IF any apology be necessary for devoting the subsequent pages of this volume to a subject that may seem foreign to the immediate design of the work, the author rests it solely upon its importance, at a périod when an indifference to principle seems to be gaining ground amongst us. If the cause of Protestant Dissenters be the cause of God, as I verily believe to be the case, then it is a cause worth contending for, and those who engage in it only in a half-hearted manner, may expect to be partakers with the Laodicean church, in the consequences of lukewarmness. The design of the following remarks is to excite a spirit of inquiry, and to awaken Dissenters to the study of their own principles. In treating upon that much abused and mistaken subject,— ecclesiastical history, I have been compelled to follow a different track to that pursued by most writers. If the reader should think I have dealt harshly with some characters, I desire him to follow me no farther than I am borne out by facts. Let him examine for himself, and try the devices of men by the sacred oracles of truth.

CHAP. I.

Concerning the true Nature of a Christian Church.

THAT man is an intellectual being, endowed with the faculty of thinking, and a capacity to receive impressions of good or evil; that he possesses a natural liberty, rendering him the subject of moral government, and accountable to the great Author of being for the choice of his actions; and that the sacred scriptures present sufficient motives and directions for the regulation of his opinions and conduct, are propositions so clear and self-evident, that it is probable they will be disputed by none into whose hands the following pages may fall. Clear, however, as they may appear to the serious inquirer, yet, the history of the world ever since it became Christian, presents us with the melancholy spectacle of conscience led in chains by some haughty tyrant, usurping the chair of infallibility, and exacting a blind submission to his unhallowed dictates. This distinguishing feature of antichrist has shown itself in every period of the church, in every nation, and in every sect that has acquired any political preponderance.

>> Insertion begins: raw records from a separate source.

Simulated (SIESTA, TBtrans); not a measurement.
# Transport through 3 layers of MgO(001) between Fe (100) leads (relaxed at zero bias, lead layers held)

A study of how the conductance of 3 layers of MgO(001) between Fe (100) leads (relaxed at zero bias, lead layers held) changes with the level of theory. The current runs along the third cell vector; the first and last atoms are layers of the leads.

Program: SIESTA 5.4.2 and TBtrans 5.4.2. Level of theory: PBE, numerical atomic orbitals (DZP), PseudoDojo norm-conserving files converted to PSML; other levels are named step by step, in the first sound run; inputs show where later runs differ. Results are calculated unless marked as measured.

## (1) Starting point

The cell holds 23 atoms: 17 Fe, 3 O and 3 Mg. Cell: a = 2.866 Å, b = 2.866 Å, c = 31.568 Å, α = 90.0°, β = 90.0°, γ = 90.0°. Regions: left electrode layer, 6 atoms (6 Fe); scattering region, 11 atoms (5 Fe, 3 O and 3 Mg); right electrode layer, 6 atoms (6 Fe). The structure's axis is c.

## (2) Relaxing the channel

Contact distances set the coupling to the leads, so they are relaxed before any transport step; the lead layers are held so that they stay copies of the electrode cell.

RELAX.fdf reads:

The history of many, as he stands connected with society, affords a profitable study both to the philosopher and to the Christian. In the sacred scriptures we have his portraiture drawn by the pen of wisdom. The different degrees of light and shade are there exhibited with striking effect: A model of virtuous obedience, and conformity to the divine image, here is proposed to us for imitation; or a slave to those hateful passions which render him an object of abhorrence, he is held up as a beacon to be avoided.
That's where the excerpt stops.